My question to public relations and communication executives: Do you still use a typewriter? No? Then why do you still issue press releases?
Oh, well, that was a rhetorical question. I did it just to emphasise a point. When technologies change, there are some things that need to change but some don’t. It is better to have a clear idea of what does and what does not change in order to make a bigger or better impact.
Strange as it might seem, we have swapped the typewriter for laptops, notebooks and netbooks — and to that extent, the keyboard is still relevant. However, isn’t it strange the smartphone also has a QWERTY keyboard?
The QWERTY keyboard was invented by Remington to prevent mechanical rods attached to keys from sticking to each other when typists moved fast and furious. The letters were spaced out so that the rods were less likely to clash with each other as typists banged away. As I see it, it also helps “touch typing” that makes our fingers and thumbs more efficient.
We simply cling on to old habits. Some of them need to change.
I am saying all that after a journalist’s tweet that accused a “full-service global communications agency” (with all of 556 Twitter followers) of changing the dates of a press release by IBM issued about a week earlier. I remember that in the 1980s and the 1990s, before the Internet and even e-mail really happened, some PR outfits used to simply reissue global press releases to local journalists without having a clue (or the clients having a clue) on what was really needed. Delaying such practices well into the 21st Century raises questions on the level of service, the professional ethics and the efficiency.
Press releases actually should not be called “press” releases anymore. They became “news’ releases and “media” releases a while ago for many. However, much like the QWERTY keyboard, we still use outmoded words (which are okay, perhaps) and outmoded practices (which are not).
Here is one more problem. When I went to the website of the consultancy mentioned above, I found a slow, meh video telling us what they do (Ideas, creativity, brand….yaawn!).
As a journalist, I love quick text-based briefs, not slow-moving bells-and-whistles video. If you can’t tell the difference between a Millennial on Instagram and a senior reporter with a deadline, you need some coaching.
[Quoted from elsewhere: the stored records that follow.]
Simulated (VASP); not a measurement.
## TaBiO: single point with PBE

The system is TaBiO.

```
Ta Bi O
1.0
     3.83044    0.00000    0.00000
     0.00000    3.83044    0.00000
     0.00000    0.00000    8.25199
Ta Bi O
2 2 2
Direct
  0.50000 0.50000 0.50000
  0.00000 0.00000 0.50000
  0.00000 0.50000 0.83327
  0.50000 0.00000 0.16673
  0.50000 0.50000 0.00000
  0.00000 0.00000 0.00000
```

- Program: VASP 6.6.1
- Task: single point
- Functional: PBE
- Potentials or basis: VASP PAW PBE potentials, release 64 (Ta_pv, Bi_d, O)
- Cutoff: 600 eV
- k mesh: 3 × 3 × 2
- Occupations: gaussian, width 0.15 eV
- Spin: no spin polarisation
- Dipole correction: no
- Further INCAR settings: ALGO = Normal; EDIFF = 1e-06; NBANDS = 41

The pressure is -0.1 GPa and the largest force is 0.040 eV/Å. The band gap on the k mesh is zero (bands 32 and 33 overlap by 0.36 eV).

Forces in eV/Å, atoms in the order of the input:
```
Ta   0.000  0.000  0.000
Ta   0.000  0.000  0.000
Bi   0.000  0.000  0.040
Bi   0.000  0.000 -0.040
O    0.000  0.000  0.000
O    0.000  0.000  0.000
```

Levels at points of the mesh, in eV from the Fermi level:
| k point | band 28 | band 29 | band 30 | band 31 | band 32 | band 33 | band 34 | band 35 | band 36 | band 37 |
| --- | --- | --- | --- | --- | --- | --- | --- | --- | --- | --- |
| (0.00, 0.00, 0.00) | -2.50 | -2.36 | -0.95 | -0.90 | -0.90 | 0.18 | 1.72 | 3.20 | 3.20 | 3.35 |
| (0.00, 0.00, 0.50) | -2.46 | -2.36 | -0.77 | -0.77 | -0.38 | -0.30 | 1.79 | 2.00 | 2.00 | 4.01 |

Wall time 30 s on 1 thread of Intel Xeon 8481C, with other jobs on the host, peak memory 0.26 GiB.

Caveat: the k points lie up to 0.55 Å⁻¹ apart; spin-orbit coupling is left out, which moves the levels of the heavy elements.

Ideally, corporate clients should be blogging more. It actually should be the job of a good PR consultancy to guide senior executives of client companies to blog on their company websites: including stuff such as what to blog on, how and when. They should be standing in as ghost-writers or editors where required but need to speed up the process so that the whole thing does not get bureaucratised. And then, the PR firms need to be doing other things.
- Be active on the social media to promote information and views of clients through a combination of sharing links and joining in conversations
- Prepare abstracts of various corporate blogs into new-age press releases with hyperlinks and then share it with the media and influencers
- Know who to target and how within the above with respect to specific issues and topics and issue the same release in different formats if need be
- Increasingly use artificial intelligence to spot users as well as abstract press releases (Yeah, right!)
Here’s the deal. New age media dissemination should all be about saving time while increasing the focus and quality of attention.
I found an AdWeek article about the future of the press release offering 5 key questions, but I had a problem with its approach that emphasised on what the client wanted and being creative, including the use of videos, and, hold your breath, crowdsourcicng multimedia.
Excuse me? That’s advertising, not public relations.
PR should have creativity but not be creative-centric. It should be information and insight-centric, IMHO. I agree there is a blurring of the divides between advertising, PR and that middle child, “content,” but we need clarity on what to use where and when. Illustrative videos may help journalists understand issues better, but old fashioned 30-second commercials or slow-moving slides to boost branding are not really it.
Then comes the issue of costs. Some clients will be ready to pay for the extra hard work in terms of allocating financial resources and human energies. Some won’t. The point is that we need a new PR ecosystem. That is the only way truly professional consultancies will get the better of simple-minded folks with a PC and a smartphone calling themselves PR firms.